Is the value returned by a function in C++ is an rvalue? Failed to initialize an instance with copy/move constructor

Question

I tried to initialize an instance with return value of a function. I expected it will call move constructor but the result is not. It seems that the return value are directly taken over by instance t. Because the t and return value in the function are the same address. Is the complier optimize this situation?

My environment is Mac OS X mavericks, default g++ -std=c++11

class T1 {
 public:
  T1() {
    printf("T1::constructor\n");
    t = new char[100];
  }
  T1(const T1 &another) {
    printf("T1::copy_constructor\n");
  }
  T1(T1 &&another) {
    printf("T1::move_constructor\n");
  }
  char *t;
};

T1 func() {
  T1 t;
  printf("add:%d\n", static_cast<void*>(&t));
  return t;
}

void rref_test() {
  T1 t = func();
  T1 t2 = std::move(t);
  printf("add:%d\n", static_cast<void*>(&t));
}


int main() {
  rref_test();

  return 0;
}

Answer 1

It depends on the return type. If the return type is an lvalue reference then the function call expression is an lvalue, otherwise it is an rvalue.
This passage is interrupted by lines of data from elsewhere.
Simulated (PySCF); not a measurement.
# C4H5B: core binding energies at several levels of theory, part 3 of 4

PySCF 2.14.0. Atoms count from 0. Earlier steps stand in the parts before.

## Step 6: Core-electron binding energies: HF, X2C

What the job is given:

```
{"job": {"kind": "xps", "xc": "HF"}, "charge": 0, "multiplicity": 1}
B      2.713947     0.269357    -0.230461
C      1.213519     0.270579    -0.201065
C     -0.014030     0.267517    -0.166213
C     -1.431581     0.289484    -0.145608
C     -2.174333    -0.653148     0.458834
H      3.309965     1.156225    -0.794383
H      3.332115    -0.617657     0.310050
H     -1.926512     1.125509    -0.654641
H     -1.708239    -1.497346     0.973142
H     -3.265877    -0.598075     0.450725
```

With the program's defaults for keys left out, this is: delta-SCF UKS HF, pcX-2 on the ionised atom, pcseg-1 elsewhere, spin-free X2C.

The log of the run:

When you write T1 t = func(); , func() is an rvalue. However this situation is a candidate for copy elision which is why you do not see any copy-constructor or move-constructor calls.

For T1 t2 = std::move(t); you should see a call to the move-constructor.

Some compilers have switches to disable copy elision, e.g. with gcc it is -fno-elide-constructors.